Today, we’re excited to announce the empowering foodservice consumers and operators challenge. Check out the challenge brief below for a deep dive into the issues. Please share questions, comments and suggestions for relevant datasets in the comments.
Are you a developer, designer or data geek interested in connected devices, nutritional data and behavior change? Snag your spot today.
Interested in having your API featured at Hack//Dining NYC? Email danielle [at] foodtechconnect [dot] com to learn about API partnership opportunities.
Unlike in restaurants, where consumers can vote with their dollars, in institutional foodservice settings, such as schools, entertainment venues and corporate cafeterias, consumers often lack a way to influence what’s on the menu.
On the other side of the table, foodservice operators have varying degrees of understanding of what their customers want. Adding to that, there are so many operational complexities–cost/price sensitivities, sourcing, food prep, etc–of running a foodservice establishment that it can be difficult to fulfill those needs once they’re known. But consumer demand has the power to shift foodservice operators’ purchasing decisions and can make their menus more tailored to their customers preferences.
This challenge is all about finding new, novel ways to capture and communicate consumers’ food needs to foodservice operators. The goal is to make the consumer voice heard in a way that can influence actors across the foodservice supply chain. Not only can this benefit consumers by giving them what they want, it can help foodservice operators sell more food by better understanding what their customers desire and what they are willing to pay for it.
In capturing and communicating consumer demand, there are a number of success characteristics we’ve identified as important. This is by no means an exhaustive list, but should be kept in mind as you develop a solution:
Price/Cost Sensitivity: Food costs are a major determining factor in what does or does not end up on an institutional foodservice menu. A large part of understanding consumer demand is also understanding what price they would be willing to pay for a given food item, especially when it comes to niche items. While understanding what consumers want and their price sensitivity for such items may or may not directly reduce food costs, it can help a foodservice operator understand market demand to better justify those costs.
Applicable to Many Foodservice Situations: Depending on the type of foodservice establishment, building rapport with the consumer is more or less difficult. For example, a corporate cafeteria may have a greater opportunity to understand its customers’ needs (ie. Bon Appetít Management Company uses DropThought to collect feedback) than a stadium where consumers only visit occasionally. How can a solution be devised that captures consumer sentiment in both types of situations?
Ongoing Dialogue: Keep the a conversation going between foodservice operator and customer. Surveys and polling are great ways to get snapshots of what people want, but having an ongoing dialogue that allows for deeper engagement can help a foodservice establishment continually refine what they’re offering to consumers.
Speaking to the Right People: There are many different players involved in running a food service establishment, each with their own type of influence on the operation. The key is to not only capture consumer demand, but to present it to decision makers in a way that allows them to act upon that information.
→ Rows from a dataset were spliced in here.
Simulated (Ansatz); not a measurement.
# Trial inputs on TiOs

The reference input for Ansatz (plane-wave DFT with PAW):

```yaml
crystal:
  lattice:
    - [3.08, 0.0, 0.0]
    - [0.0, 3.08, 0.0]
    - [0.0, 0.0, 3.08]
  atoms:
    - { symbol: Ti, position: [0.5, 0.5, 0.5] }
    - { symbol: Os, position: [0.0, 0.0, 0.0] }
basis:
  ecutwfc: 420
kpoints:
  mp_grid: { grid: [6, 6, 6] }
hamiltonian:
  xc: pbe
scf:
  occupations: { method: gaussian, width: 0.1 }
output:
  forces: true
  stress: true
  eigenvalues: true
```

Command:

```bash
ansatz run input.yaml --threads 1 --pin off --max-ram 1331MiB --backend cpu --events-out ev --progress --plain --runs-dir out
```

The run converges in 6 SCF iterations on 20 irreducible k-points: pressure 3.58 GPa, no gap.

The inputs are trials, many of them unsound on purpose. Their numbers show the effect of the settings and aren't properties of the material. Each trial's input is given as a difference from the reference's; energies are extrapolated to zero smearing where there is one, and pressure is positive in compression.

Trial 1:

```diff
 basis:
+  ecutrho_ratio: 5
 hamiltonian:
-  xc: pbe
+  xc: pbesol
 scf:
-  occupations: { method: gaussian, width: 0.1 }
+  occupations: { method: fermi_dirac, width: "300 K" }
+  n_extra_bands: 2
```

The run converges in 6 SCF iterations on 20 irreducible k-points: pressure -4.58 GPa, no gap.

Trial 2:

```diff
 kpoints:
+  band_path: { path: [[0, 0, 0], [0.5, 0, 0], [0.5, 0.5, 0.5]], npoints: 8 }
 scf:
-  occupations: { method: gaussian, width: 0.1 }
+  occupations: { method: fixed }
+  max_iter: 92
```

Actionable Insights: Consumer sentiment can be very fuzzy and its not always clear what to make of it once it’s collected. Here, the key will be to help determine the kinds of actions foodservice operators should take, given a specific type of consumer feedback. Information needs to be presented in a way that’s actionable and impactful.
Impactful Stories: The narrative of “why” consumers want something and how much they are willing to pay is crucial. Without a strong narrative, consumers’ demand has little impact on influencing decisions up the foodservice supply chain.
Unlike other foodservice environments–like an independently owned restaurant, where customers can more easily voice their opinions–institutional foodservice remains a place where the consumer lacks a voice. This challenge aims to raise the overall quality of food available in foodservice establishments of all types.
There are many ways to accomplish this, but giving consumers a stronger voice and translating that voice into actionable insights is a worthwhile objective for consumers and the establishments. By improving this connection, we hope to create an environment with happier customers and more financially successful establishments.
The Consumers: focus on those who dine in an institutional foodservice setting across a number of scenarios, from a sports stadium to a university cafeteria. Examine the differences in context and capabilities that these various foodservice establishments have to offer.
Foodservice Operators: the functions within an institutional foodservice establishment typically consist of operations and purchasing, culinary, marketing, and distribution. All have various impacts and influence over what goes onto a foodservice menu, which should be understood in designing a solution.
Subject Matter Expert: HOMEGROWN Concessions
At the Hackathon, Glenda Yoder and Sonya Dagovitz from HOMEGROWN Concessions will be available to interview to understand the context of how an institutional foodservice establishment operates. Sample questions are below to get you started, but your overall goal is to determine what’s working, what isn’t working, and what could be changed to better empower foodservice establishments to understand their customers’ needs.
About HOMEGROWN CONCESSIONS: HOMEGROWN is a foodservice concessions provider that was born out of a need to serve local, family farm sourced food at the Farm Aid concert series. HOMEGROWN works with large concert and sporting venues to source food from family farms for up to 30,000 people for an all-day concert event. Since 2007, more than 100,000 people have enjoyed food from HOMEGROWN that fit their stringent quality criteria. Food must be sustainably produced by family farmers, identified as local, or organic, or non-GMO, or humanely raised, or utilizing other ecological practices, along with a commitment to a fair price for producers. Homegrown has built up expertise in making high quality food available to customers in foodservice at large scales. We encourage hackers to dive deeper with HOMEGROWN to understand what they’ve done, how they did it and how technology can help scale their approach to a wider range of foodservice contexts.